It was bad enough when the U.S. Postal Service's inspector general said earlier this month that it is seeking proposals from outside groups about possible postal banking services.
Then the inspector general added new details to his controversial postal banking proposal; he's now pitching the concept as a way for credit unions and banks to maintain a physical presence in communities where branches no longer make economic sense.
In a recent speech in North Carolina, Inspector General David Williams described his vision of an online exchange on which CUs and banks would be able to list their products, with retail transactions being processed in thousands of post offices across the nation.
Though Williams was vague about the details, he suggested that the exchange could be used to comparison-shop before consumers walk into a post office to make the transaction, which could be the purchase of a prepaid card, or down the road, a small-dollar loan.
He emphasized that even in the digital era, consumers still need ways to switch between different monetary instruments—such as cash, checks, debit cards, prepaid cards, etc.—and many often rely on branches for these services.
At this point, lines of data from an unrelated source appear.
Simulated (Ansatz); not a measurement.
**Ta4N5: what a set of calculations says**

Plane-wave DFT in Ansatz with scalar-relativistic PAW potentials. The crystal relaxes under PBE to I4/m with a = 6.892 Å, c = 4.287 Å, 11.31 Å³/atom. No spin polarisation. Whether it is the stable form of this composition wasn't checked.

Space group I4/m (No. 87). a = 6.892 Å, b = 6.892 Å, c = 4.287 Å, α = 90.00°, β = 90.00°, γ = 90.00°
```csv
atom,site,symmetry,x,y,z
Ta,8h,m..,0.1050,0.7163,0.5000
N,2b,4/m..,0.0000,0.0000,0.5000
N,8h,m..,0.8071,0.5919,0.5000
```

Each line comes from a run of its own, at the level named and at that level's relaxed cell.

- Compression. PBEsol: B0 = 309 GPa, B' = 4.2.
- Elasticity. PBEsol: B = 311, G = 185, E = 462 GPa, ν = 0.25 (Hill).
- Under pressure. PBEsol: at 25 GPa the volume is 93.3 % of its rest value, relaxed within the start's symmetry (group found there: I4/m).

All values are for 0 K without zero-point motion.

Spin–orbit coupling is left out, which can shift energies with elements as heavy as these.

As many rural bank branches disappear, Post Offices could fill the void. For example, someone who has a prepaid card but needs a check or money order to pay rent to his or her landlord each month.
But credit union trade groups have joined their banking industry counterparts in rejecting the idea and raising concerns about the feasibility of USPS delivering traditional banking services.
"You wouldn't have a FedEx and UPS had the Postal Service been a model of efficiency and service, so you want to unleash that failed model on the financial system?" said Cam Fine, CEO of the Independent Community Bankers of America when the proposal was first floated earlier this year. "It's the worst idea since the Ford Edsel."
A controversial white paper released in January that first floated the proposal suggested that if the Postal Service were to begin offering financial services to the underbanked, it would be a "major new revenue" stream and suggested the postal service could raise as much as $9 billion by providing financial services to the underserved—a market of more than 60 million consumers.
Credit union insiders and experts remain skeptical.
"I think that [$9 billion] number is overstated," said Kevin Yaeger, chair of the National Council of Postal Credit Unions and CEO at Post Office CU in Madison, Wis. "There are things on the expense side of the equation; it's not just all income. "A lot of those fees that both banks and credit unions charge are to set off expenses, and some of those are real hard-dollar costs associated with providing these types of services. Whether it be checking OFAC to make sure somebody's not on a list or something like that, those are things that time staff time and energy, and frankly we've worked that into our business model."
The research proposals that the inspector general is requesting would take a closer look at the types of products that could be offered at postal branches. It would also assess implementation strategies, including potential partnerships with a single financial institution or "multiple financial institutions based on region or product."
"In laying out potential plans of action and analyzing the pros and cons of each one, the [inspector general's office] aims to inform the Postal Service and other stakeholders as they consider how to move forward," the office said in its request for proposals.
William Yarborough, CEO at U.S. Postal Service FCU in Clinton, Md., noted that there is precedent in other nations for postal-banking partnerships.
"They've been doing it in Europe for a long time," Yarborough said. "If you go to a British post office, you'll see in the corner, for example, a little area set up where they discuss certificates or savings or checking or credit card products."
He admitted that while the idea has some merit, the devil is always in the details—particularly when it comes to
"You've got to make it work, otherwise it will pull down whoever is providing that service if it's not priced appropriately," Yarborough said. "You have to have safeguards built in and the organizations have to have the resources to do all of this without it pulling down the organizations."
One major concern for Yarborough is that credit unions were not mentioned by name in the original white paper until midway through the report. He said that the authors of the report told him they used the word "bank'"as an all-inclusive term, but because postal credit unions have been providing banking services to their members for more than 80 years, "the Postal OIG, in my opinion, should be talking to us about this from the get-go."
Cutting Into CU Marketshare?
Could the U.S. Postal Service be cutting into credit union market share and potential membership? Or are there enough underserved consumers to go around?
Don DeCinque, president and CEO of Atlanta Postal Credit Union, downplayed those fears. Not only is the underserved market big enough for all comers, he said, but if those consumers were reachable, they probably would have already been converted into credit union members by now.
"Although it is a shame they haven't joined a credit union, and we, as credit unions, need to do more work to bring this market into the credit union fold," he added.
Meanwhile the announcement of the request for proposals came just days before news broke that the USPS was the victim of hacking.
Both Yarborough and Yaeger, however, downplayed the data breach, noting that anyone can be a victim these days.
"I think we try to stay a step or two ahead of the criminals, but unfortunately there are governments and organized crime spending more money on their IT budgets than probably our combined industry because [hacking] is so lucrative," said Yaeger. "That's the nature of being out there on the internet; anybody is vulnerable. Cyber security is top-of-mind for us, and I'm sure it was top of mind for the U.S. Postal Service and will continue to be."